“Remove yourself, physically. Change time zones and continents or lock yourself away in your bedroom or do anything that will limit your contact with the person you usually pass hours, days, weeks with. Do it because you have to, because today you need to see something new or today you need to see no one. Isolate yourself until you’re lonely and not just alone, until you can’t stand to stay away any longer, until you begin to wonder why you holed up in this jail cell in the first place. Everything, everywhere will feel like a jail cell.
Or remove yourself, mentally. Challenge the distance between your two minds; pick an empty argument so that its frayed resolution can loom in the void you’ve created. Harp on the memory of particular days, days that seem ancient now, days you spent together like that Indian summer when you took an hours-long drive and the people and things inside of the car glowed like trophies trapped in a permanent golden hour. Remember the things you said to each other on that car ride, remember the night that followed it and miss that person. Where did that person go?
Take inventory of your life and note what’s gone missing. The easy company. The long talks. The unblinking, all-knowing eye contact. These are things you now know exist but had never taken special notice of before. Now they’re showing up to take you to task, to make you acknowledge how rare it is to find them in someone else. Here they are, these objects of joy, obvious as ever now that they’re out of reach, now that they’re being withheld.
Try to regain what you’ve lost but have trouble expressing yourself. Choose all the wrong words; speak your own limited language. You’ll mean to say, “I’m keeping busy,“ or “How was your day?” or “I’ve been reading this fantastic book you’d like; you should borrow it,” but all of the sentiments just spill out of your mouth as “I miss you.” Every gap in conversation caulked with “I miss you.” You’ll momentarily question where all of your other thoughts went, you had them five minutes ago but these three words are all you can manage to articulate.

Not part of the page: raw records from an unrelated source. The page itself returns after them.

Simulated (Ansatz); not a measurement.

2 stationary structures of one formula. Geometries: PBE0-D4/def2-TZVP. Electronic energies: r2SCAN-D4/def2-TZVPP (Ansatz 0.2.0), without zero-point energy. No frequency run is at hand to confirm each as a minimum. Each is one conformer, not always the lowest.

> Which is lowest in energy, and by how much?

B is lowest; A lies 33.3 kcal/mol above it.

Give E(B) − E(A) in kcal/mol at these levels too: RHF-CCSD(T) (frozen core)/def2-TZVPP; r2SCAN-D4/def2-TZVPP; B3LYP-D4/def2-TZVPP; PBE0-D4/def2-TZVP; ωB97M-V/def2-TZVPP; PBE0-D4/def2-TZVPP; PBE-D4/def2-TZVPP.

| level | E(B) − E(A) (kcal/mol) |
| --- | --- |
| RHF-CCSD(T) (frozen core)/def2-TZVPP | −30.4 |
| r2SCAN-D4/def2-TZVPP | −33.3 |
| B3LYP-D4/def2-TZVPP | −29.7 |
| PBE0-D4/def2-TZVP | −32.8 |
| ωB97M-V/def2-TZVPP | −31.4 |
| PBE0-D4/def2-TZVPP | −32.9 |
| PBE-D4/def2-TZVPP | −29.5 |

Miss someone until they come back, or until you come back, until their absence in your life becomes something to be avoided at all costs. Miss them until you don’t have to anymore, until you’re reunited in your favorite booth in your favorite restaurant ordering your favorite meal, miss them until it feels like you never left. Or miss them until you can’t anymore, until the things you miss are identified and cataloged as things and not a person, until you figure out that easy company and long talks and unblinking, all-knowing eye contact will find you again the way they found you the first time. Miss someone until you don’t."